More history posts coming soon as I get time. Meanwhile, here’s a blast from my own past. Shortly after I rebuilt my 1974 shovel in the early ’80s – refurbished 1954 rigid wishbone frame, fresh motor, fresh paint, the works – I went on a group ride to Lake Buchanan in the Highland Lakes Region of Central Texas. A few weeks later a fellow who’d been on the ride with us – a fellow I didn’t even know – came in the shop where I worked and dropped some pics on me. They were all great shots, but the one below captures the pure joy and pride I was feelin’ that day!
A little while later I rode up to Little River, a little town outside Temple, Texas, and raced heads-up in the run-what-ya-brung FL class. Did pretty good, for a virtually bone-stock motor!
A couple years later I rode to Sturgis, South Dakota, for the big rally that city hosts every summer. I rode my shovel and my partner rode his rigid jockey-shift 1973 shovel chop. We lit out of Austin Friday night after work, took a leisurely ride up IH35 into Kansas, and then meandered west and northwest into Sturgis. We camped twice, and even stopped to visit my brother’s in-laws in Kearney, Nebraska, and still made it in time to pitch our tents before sunset on Sunday night!

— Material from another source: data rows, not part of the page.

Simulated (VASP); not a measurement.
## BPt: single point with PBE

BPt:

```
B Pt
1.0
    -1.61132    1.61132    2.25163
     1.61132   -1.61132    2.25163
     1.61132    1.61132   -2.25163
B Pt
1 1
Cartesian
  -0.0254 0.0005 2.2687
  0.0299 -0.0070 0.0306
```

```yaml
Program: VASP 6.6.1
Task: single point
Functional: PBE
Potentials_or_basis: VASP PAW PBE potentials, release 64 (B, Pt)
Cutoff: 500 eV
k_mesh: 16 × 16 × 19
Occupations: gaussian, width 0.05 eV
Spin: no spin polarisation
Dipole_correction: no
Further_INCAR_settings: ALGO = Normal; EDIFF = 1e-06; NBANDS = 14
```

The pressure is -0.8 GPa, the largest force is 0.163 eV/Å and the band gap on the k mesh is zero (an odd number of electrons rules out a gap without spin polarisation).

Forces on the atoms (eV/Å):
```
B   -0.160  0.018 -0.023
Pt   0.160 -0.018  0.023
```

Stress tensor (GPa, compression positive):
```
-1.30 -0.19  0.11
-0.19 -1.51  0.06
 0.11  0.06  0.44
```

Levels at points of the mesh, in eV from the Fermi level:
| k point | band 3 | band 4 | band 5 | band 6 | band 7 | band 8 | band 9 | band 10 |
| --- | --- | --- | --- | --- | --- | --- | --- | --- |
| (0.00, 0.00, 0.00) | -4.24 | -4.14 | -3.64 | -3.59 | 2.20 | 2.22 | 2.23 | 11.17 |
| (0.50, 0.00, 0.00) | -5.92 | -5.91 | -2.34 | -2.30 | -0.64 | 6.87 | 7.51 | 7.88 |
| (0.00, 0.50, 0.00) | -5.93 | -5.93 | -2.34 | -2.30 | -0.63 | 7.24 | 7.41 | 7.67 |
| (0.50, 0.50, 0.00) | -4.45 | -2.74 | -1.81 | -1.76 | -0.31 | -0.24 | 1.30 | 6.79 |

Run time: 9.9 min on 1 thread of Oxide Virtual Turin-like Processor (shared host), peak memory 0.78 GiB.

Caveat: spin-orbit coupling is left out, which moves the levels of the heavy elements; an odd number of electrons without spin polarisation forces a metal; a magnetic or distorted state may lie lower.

Sturgis was fun – it was a blast having motorcycles outnumber cars, for once – but the only reason I’d go back during the rally would be to create a “35 years later” documentary film or photo essay. Wouldn’t mind getting up there to ride those roads when they weren’t packed with drunk bikers, though!
And speaking of packed: Here’s downtown Sturgis on the Monday night of the rally week. Remember, this was 1982, and 30,000 was a record-breaking crowd for the rally – the biggest in attendance (thus far, anyway) since the rally began back in the late ’30s.
Had to do the tourist bits, of course:
All in all I had a blast – put on some miles, saw some fun stuff while motoring through the always fascinating (to me) American landscape, and met some really cool folks. As stated above, I wouldn’t want to do it every summer, but I think every biker owes it to him or herself to make the scene at least once!